Consumption

Consumption is the whole point of food systems! Who gets to eat what food, and how often, is very much determined by the dynamics of production, distribution, and processing. Health outcomes in humans are tied to the kinds of foods produced (for example, are they high-calorie fats and carbohydrate crops, nutrient-rich vegetables, or nutrient-dense animal products?). These outcomes are also tied to the ways foods are produced (for example, are they pesticide-drenched or not?), processed (for example, are they kept whole, fermented, or otherwise chemically reconfigured?), and distributed (most especially, their accessibility and affordability to the consumer).

The previously mentioned exchange value of food influences where foods end up, and who ends up able to eat them, in direct and indirect ways. Most directly, if someone lacks the money to buy sufficient foods, they are likely to end up hungry. A full assessment of food distribution and consumption, then, should include unpacking how the commodification of food affects where food ends up. The process of commodification is also more hidden and complex to the average person than simple market prices indicate. This is evidenced by commodities stock markets, where traders speculate on the prices of foods: these stock markets have been cited as having helped create the 2007/2008 “food price crisis”—where hundreds of millions of people lost affordable access to staple foods suddenly.

While human physical health and issues of hunger and malnutrition are clearly important, there is also the longstanding cultural importance of food. Cooking traditions and specific ingredients have been passed down generation to generation. Those ingredients might be rare or difficult to find as food cultures become homogenized and standardized around the globe. Cooking itself is in some ways become a “lost art”—at least for those in the developed world—as people have less and less time to cook, less interest to cook, less skills in cooking, and more access to processed and pre-made foods, like restaurant-made and microwave meals.
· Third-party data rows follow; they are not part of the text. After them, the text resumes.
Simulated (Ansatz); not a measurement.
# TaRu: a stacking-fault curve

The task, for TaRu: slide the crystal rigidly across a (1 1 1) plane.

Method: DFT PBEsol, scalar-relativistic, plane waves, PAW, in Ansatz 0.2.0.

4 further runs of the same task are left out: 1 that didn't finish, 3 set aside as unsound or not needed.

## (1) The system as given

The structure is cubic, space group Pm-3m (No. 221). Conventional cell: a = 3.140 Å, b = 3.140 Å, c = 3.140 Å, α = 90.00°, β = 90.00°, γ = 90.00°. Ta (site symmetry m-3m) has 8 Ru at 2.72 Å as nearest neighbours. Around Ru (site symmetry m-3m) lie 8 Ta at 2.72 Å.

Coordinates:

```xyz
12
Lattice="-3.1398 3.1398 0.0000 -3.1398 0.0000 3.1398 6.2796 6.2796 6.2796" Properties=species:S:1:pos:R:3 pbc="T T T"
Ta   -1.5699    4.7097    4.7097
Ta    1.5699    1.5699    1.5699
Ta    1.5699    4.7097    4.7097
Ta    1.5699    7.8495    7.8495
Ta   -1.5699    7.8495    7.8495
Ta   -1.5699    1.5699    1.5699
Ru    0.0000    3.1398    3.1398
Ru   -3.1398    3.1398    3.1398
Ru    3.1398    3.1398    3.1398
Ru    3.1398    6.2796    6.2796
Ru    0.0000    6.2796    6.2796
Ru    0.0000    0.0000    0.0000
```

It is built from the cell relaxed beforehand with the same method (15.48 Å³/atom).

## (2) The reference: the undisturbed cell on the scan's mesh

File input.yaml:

The question of whether we should accept the modernization of food culture—such that food cultures and ingredients are evermore globalized and no longer as geographically static, and food is consumed more quickly and more often outside of the home—is an important one for food systems. Are these part of the problem of food systems? The “Slow Foodmovement argues this way: “fast food” culture and the replacement of local food cultures with international ones are bad omens for a future of food that is “good, clean, and fair”.